The book is primarily a memoir and a history. Carter was so wrapped up in the Middle East peace process before, during and even after his Presidency, that his memoir takes us through a chronological order - focusing on the period from 1973 forward. He discusses the players, the agreements and the problems in general terms, but with enough first-hand detail to get a real feel for the background. Chapters on each US President's contributions are interspersed with chapters on other Arab countries in the area, recollections of first visits to the area and more detailed looks at various agreements between Israel and the Palestinians or other Arab states.

It is only in the final few, short chapters that Carter pulls together his case of how Israel's responses and actions are not helping in the movement towards peace in the Middle East. Criticism from American Jews says the book contains factual errors. Many, if not all the detractors object to the idea that Israel has committed human rights abuses against the Palestinians. If that was all that was in these chapters, perhaps some of the criticisms against Carter and the book would be valid. But Carter doesn't leave the Palestinians blameless. Both sides need to make changes - to make concessions if there is any hope for peace.

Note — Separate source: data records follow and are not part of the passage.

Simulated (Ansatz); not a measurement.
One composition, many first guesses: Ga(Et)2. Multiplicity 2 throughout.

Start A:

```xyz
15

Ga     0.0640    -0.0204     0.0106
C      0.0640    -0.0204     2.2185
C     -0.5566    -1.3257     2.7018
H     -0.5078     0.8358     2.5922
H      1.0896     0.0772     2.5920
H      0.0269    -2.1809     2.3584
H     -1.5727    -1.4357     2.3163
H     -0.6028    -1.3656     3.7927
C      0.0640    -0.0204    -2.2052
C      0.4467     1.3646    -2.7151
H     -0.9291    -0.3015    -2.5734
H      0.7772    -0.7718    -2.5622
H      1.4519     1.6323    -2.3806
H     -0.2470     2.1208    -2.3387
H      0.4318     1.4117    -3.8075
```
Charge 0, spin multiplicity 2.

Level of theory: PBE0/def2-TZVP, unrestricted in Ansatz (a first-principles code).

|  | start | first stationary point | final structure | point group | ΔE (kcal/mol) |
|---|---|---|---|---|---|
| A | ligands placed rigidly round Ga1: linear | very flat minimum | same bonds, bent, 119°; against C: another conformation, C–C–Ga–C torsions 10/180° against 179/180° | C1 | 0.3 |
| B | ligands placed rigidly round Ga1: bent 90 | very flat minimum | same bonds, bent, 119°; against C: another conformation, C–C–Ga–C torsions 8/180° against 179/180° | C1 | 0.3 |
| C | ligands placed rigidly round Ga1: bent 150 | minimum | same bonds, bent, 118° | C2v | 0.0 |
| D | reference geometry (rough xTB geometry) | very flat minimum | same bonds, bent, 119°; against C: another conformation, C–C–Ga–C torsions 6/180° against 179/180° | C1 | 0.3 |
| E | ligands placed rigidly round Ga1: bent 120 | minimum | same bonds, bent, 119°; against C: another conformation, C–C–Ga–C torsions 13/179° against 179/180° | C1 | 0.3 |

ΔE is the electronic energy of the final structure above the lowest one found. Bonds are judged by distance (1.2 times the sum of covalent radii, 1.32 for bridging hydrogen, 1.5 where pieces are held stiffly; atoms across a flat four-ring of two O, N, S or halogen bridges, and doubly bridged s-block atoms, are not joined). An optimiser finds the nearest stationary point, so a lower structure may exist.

After reading the book I tend to agree with the assessment by some that those who condemn the book are not condemning the content so much as the use of the word "apartheid", even though Carter makes it clear that he doesn't feel it is a racist apartheid, but one centered on land acquisition. The nightly news televises forced segregation, a lack of voting rights, and economic devastation of the Palestinians in the occupied territories. You can quibble over words, but Carter is a prominent voice that is trying to show that Israel - along with the Palestinians - has to make fundamental changes in their behavior for there to be any hope of a resolution to this seemingly endless problem. And apparently many people don't like this concept. Proving Carter's point, instead of engaging in meaningful dialog, these critics attack the word, attack the book, and attack the messenger.

Included in the book are seven appendixes, containing the text of U.N. Resolutions 242, 338 and 465; the Camp David Accords of 1978; the Framework for Egypt-Israel Peace Treaty of 1978; the Arab Peace Proposal from 2002; and Israel's Response to the Roadmap of May 25, 2003.

This book is highly recommended for all libraries.